To the Editors:

While others applaud, as do I, the appearance and growth of The New York Review, permit me to commend your inspired use of Mr. David Levine’s fine allusive drawings—wry, sly, and remarkably atmospheric—in partnership with Grandville’s astonishing conceptions. (An editorial note on these “contributors” might be of general interest.)

A. E. Peters

Albion, Michigan

David Levine graduated from the Tyler School of Fine Arts, Philadelphia, in 1949, later studied with Hans Hofmann, and has since had many one-man shows in the media of oil, water-color, and charcoal. His paintings have been exhibited in numerous museums and galleries throughout the country, among them the Brooklyn Museum, the Art Institute of Chicago, the Whitney Museum of American Art, and the Corcoran Gallery.
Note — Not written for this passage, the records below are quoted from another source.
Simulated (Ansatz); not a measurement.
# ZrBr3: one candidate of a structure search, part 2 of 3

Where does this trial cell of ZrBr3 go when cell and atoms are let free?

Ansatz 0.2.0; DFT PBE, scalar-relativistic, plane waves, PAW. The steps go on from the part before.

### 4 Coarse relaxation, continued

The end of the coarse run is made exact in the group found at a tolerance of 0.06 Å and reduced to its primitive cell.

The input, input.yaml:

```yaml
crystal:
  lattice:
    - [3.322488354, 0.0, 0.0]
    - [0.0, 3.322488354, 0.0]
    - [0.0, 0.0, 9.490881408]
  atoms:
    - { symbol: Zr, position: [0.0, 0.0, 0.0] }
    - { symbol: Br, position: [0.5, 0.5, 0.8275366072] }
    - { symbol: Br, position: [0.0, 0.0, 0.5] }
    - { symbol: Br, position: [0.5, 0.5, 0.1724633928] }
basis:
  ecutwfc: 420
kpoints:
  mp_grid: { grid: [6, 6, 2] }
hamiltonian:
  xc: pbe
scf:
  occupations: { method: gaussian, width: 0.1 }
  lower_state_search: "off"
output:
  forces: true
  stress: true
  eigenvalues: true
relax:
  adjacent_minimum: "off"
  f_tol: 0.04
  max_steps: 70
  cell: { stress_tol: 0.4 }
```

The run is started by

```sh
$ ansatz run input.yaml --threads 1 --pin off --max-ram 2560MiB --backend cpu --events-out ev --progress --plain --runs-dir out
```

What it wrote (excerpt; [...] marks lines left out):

J. J. Grandville was the name under which the French artist Jean Ignace Isadore Gérard (1803-1847) produced an enormous output of drawings, lithographs, and wood engravings. He was famous for his caricatures of political and social life and is today admired for the animals, insects, and flowers which he illustrated such works as Scènes de la Vie Privée et Publique des Animaux, La Fontaine’s Fables, Un Autre Monde, and Les Métamorphoses du Jour. He died in a lunatic asylum.